I recognise that many essential services are devolved and the responsibility of the Scottish Government and local authorities, which play a key role in supporting asylum dispersal. I have been amazed by the on-going and constant efforts of Scottish third sector organisations in making an invaluable contribution to supporting asylum seekers in Scotland. We are proud to support those organisations, and the Scottish Government is providing nearly £1 million to third sector organisations in 2023-24 for refugee integration work.
We have taken a human rights-based approach to our policy on asylum, with our “New Scots Refugee Integration Strategy 2018-2022” being clear that integration should be supported from day 1 of arrival. We are clear that that applies whether a person first arrives as a refugee or as someone who is seeking asylum.
The new Scots strategy was developed and led in partnership by the Scottish Government, the Convention of Scottish Local Authorities and the Scottish Refugee Council, and it helped Scotland to secure £6 million from the European Union’s asylum, migration and integration fund, which went towards a £6.6 million project to support refugee integration.
I am committed to working with our new Scots partners to refresh the strategy, building on work to date, and ensuring that it continues to be informed by refugees, people seeking asylum and those with experience of supporting both groups in our communities.
The ambition of new Scots is the right one: to support everyone so that they have the best shot at integrating, and to ensure that they are properly supported and able to realise their human rights. However, I stress the difficulty in achieving that fully within the constraints of devolution. For example, we are providing more than £1 million to support the delivery of our ending destitution together strategy, which improves support for people with no recourse to public funds, including many asylum seekers.
We do not believe that anyone should be pushed into destitution, but we have no power over whom NRPF is applied to, nor can we support those with NRPF to access Scottish benefits or the Scottish welfare fund.

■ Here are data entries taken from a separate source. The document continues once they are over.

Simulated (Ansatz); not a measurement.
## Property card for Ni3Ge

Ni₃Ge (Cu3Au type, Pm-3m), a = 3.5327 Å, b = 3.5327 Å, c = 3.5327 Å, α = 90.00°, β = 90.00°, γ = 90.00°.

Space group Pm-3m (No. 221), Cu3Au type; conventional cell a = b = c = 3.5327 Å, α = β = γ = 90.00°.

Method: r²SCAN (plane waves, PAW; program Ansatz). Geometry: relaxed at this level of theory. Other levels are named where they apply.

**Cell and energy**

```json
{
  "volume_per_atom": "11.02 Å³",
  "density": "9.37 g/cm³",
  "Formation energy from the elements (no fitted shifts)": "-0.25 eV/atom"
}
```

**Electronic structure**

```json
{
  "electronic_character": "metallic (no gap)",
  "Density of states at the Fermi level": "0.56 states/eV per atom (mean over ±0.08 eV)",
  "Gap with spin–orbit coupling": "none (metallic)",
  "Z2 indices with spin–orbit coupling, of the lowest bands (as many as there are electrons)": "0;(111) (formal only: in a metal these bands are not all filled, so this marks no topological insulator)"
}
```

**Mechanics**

The British Red Cross is a valued partner in delivering crisis funds to those who need them, including asylum seekers with NRPF. However, it should not be necessary to resort to crisis funding to make sure that someone is not made destitute, and Scottish ministers continue to raise issues and concerns about NRPF with the UK Government.
At this point, I would like to mention briefly the Illegal Migration Bill and the opposition of the Scottish Government and Scottish Parliament to it. The Parliament, of course, debated and agreed a motion describing the bill as “dehumanising and immoral”. The bill is currently at its committee stage with the House of Lords, with a report expected in early July.
The Scottish Government is clear that the bill will prevent people, including those being human trafficked, from accessing safety and support in Scotland, and we believe that the UK Government should withdraw it immediately. We know that trafficking victims are often suffering from severe trauma, that they have little choice about their movements and that they are frequently unaware of their location or how they entered a country. Therefore, removing existing protections based on how they entered the UK is irresponsible and indefensible. It will make victims much less likely to seek help, tightening the grip of perpetrators, and therefore making the job of the Scottish Government in supporting victims of human trafficking—a duty that we take extremely seriously—very difficult.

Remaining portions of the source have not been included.